Ever wondered where the most expensive cities to live in the world are? Open Access Government looks into price comparisons of basic goods and utilities in 5 of the priciest cities around the globe

Statistics vary but generally, Hong Kong, New York, Geneva, London and Tokyo are considered some of the most expensive cities to live in the world.

With the cost of living rocketing, it is more important than ever to know exactly how much things cost. Open Access Government compares the prices of basic goods and necessities – such as rent, bills and food items – in five of the most expensive cities in the world to give you an idea of how much you can expect to pay to live there. We also factor in the average wage of a person living there for better means of comparison.

1. Hong Kong is the most expensive city to live in the world

Owing to its mammoth population size of 7 million people and finite spice, rent and hotels are extremely expensive. The price of food varies – depending on whether you buy fresh, imported produce versus local, market produce. Alcohol is also notoriously high priced. Transport, on the other hand, is cheap.
  • 1 kilo of tomatoes costs £2.44.
  • A loaf of fresh white bread costs £1.88.
  • A regular cappuccino costs £4.13.
  • One pair of Levi’s jeans costs £66.39.
  • A one-bedroom apartment in the city centre costs £1,835.69.
  • Basic bills (electricity, heating, cooling, water, garbage) for 85m2 apartment costs £157.79.
  • The average monthly net salary (after tax) is £2,538.80.

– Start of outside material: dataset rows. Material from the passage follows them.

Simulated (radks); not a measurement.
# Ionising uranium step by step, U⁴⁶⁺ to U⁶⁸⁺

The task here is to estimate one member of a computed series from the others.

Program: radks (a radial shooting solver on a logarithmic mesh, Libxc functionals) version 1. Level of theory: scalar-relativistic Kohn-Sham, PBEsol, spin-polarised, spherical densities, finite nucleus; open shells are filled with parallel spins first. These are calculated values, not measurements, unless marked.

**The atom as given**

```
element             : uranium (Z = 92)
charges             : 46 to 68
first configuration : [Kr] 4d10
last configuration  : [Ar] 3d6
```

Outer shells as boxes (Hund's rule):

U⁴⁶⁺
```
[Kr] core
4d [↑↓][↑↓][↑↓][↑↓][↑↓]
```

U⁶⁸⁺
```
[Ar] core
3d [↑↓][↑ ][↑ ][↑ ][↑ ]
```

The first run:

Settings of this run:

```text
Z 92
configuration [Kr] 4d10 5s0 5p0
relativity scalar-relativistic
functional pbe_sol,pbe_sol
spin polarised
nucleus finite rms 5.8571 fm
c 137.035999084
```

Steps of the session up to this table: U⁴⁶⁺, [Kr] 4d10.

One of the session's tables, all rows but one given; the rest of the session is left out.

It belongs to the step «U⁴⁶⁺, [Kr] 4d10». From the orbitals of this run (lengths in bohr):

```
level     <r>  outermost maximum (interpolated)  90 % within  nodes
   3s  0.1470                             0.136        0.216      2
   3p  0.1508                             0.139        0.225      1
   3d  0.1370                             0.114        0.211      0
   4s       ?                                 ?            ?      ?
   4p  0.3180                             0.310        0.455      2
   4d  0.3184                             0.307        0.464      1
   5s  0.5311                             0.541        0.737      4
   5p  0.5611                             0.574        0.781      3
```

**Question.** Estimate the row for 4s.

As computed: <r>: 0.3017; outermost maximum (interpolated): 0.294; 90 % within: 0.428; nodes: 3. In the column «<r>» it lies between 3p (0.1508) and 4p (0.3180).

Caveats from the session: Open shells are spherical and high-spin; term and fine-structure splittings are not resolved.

2. New York is the priciest city in America

It is perhaps no surprise that New York is one of the most expensive places to live in the world. In fact, the price of accommodation has risen by 12% in the past year. About two-thirds of New Yorkers rent, and renters in all five boroughs spend more than 30% of their income on housing costs. New York residents also spend more on grocery shopping than residents in any other US city.
  • 1 kilo of tomatoes costs £5.02.
  • A loaf of fresh white bread costs £3.31.
  • A regular cappuccino costs £4.24.
  • One pair of Levi’s jeans costs £51.52.
  • A one-bedroom apartment in the city centre costs £2,877.46.
  • Basic bills (electricity, heating, cooling, water, garbage) for 85m2 apartment costs £134.07.
  • The average monthly net salary (after tax) is £5,257.98.

3. Geneva is the most expensive city in Europe

Geneva is considered to be extremely beautiful and has one of the highest life qualities of anywhere in the world. This idyllic living comes at a cost so be prepared for high prices when it comes to rent, food, and transportation.
  • 1 kilo of tomatoes costs £2.71.
  • A loaf of fresh white bread costs £2.25.
  • A regular cappuccino costs £3.70.
  • One pair of Levi’s jeans costs £87.01.
  • A one-bedroom apartment in the city centre costs £1,754.12.
  • Basic bills (electricity, heating, cooling, water, garbage) for 85m2 apartment costs £148.89.
  • The average monthly net salary (after tax) is £5,331.49.

4. London has the highest cost of living of any UK city

© Sven Hansche
London prices for rent and public transport are some of the most astronomical in the world. It is not uncommon for Londoners to spend more than half of their salary on accommodation.
  • 1 kilo of tomatoes costs £2.40.
  • A loaf of fresh white bread costs £1.21.
  • A regular cappuccino costs £3.23.
  • One pair of Levi’s jeans costs £77.17.
  • A one-bedroom apartment in the city centre costs £1,787.69.
  • Basic bills (electricity, heating, cooling, water, garbage) for 85m2 apartment costs £241.19.
  • The average monthly net salary (after tax) is £2,538.80.

5. Tokyo is another expensive Asian city

Japan is well-known for being an expensive price to live in, and so with Tokyo as its capital city is it not surprising that the bustling city has a very high cost of living. Rent, car ownership and transport are especially expensive.
  • 1 kilo of tomatoes costs £4.36.
  • A loaf of fresh white bread costs £1.37.
  • A regular cappuccino costs £2.90.
  • One pair of Levi’s jeans cost £66.39.
  • A one-bedroom apartment in the city centre costs £943.73.
  • Basic bills (electricity, heating, cooling, water, garbage) for an 85m2 apartment costs £144.19.
  • The average monthly net salary (after tax) is £2,268.11.
All statistics have been taken from Numbeo and were accurate on the date of publication.